/rsync-both-remote

A little wrapper around rsync that supports remote to remote file transfer.

Primary LanguageShellMIT LicenseMIT

Motivation

Have you ever found yourself in the need to quickly transfer a big directory from one to another machine? Then this script is for you. rsync by itself does only allow local to remote or remote to local file transfers. This script uses the rsync daemon mode to transfer files between two remote machines. Thereby, it supports two modes:

  1. Relayed (default): Data is transferred over your local machine between two remote hosts. This is guaranteed to work since it uses SSH forwarding to make a connection between the machines. Though, it can be slow because every bit of data is moved through your machine.
  2. Direct (--direct): In this mode the connection is established directly between the machines. This fails if the machines can't ping each other, so only use it when you know that the machines are in the same network. But if you use it, your transfers will be pretty fast.

Installation

You should be able to just clone this repository and copy the script to a chosen location. There is also a Makefile that symlinks the script to $HOME/.local/bin.

Nix

If you use Nix, you can install the script permanently with:

nix profile install github:fabian-thomas/rsync-both-remote

The derivation appends packages like ssh and rsync to the PATH, so the script should prefer the local packages.

Usage

Use this script as you would use rsync, but make sure to checkout the caution section below.

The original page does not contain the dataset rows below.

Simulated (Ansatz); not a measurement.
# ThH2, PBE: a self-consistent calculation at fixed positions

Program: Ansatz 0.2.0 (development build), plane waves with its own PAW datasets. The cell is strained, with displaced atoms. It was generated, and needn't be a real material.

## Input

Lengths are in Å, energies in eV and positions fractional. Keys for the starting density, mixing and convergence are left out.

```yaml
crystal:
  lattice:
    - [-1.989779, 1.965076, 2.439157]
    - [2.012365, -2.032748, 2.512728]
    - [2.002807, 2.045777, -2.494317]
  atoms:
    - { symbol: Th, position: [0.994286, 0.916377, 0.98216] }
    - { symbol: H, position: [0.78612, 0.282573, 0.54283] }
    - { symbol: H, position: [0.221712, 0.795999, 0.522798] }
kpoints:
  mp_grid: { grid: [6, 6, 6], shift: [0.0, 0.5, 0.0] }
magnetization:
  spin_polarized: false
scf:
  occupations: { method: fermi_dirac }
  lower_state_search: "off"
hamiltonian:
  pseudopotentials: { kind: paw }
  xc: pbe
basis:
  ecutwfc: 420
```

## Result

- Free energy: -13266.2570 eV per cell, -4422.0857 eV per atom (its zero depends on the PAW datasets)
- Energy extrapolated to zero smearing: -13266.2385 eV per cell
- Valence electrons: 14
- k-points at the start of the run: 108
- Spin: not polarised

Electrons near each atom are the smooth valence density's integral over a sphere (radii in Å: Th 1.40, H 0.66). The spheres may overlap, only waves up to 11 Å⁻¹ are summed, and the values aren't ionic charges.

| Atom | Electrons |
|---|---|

rysnc-both-remote --direct user@remote-machine-1:file/in/home/dir remote-machine-2:

Caution

The script currently uses the following rsync options:

-ahrP --delete

Especially the --delete might be too destructive for you.

Shell completion support

Not sure if this works for bash/fish too, but this works for zsh:

compdef rsync-both-remote=rsync

Security

Security is not a primary goal of this script, although you should be pretty safe from a network attacker. SSH port forwarding makes sure that your network is secure in the non-direct mode. In the direct mode you should be safe since the script uses a password to init the transfer. An attacker on your or one of the remote machines is out of the threat model this script protects you against. To fix that you could copy the config files, especially the password and secrets files to your home directory instead of copying them to the world writable /tmp.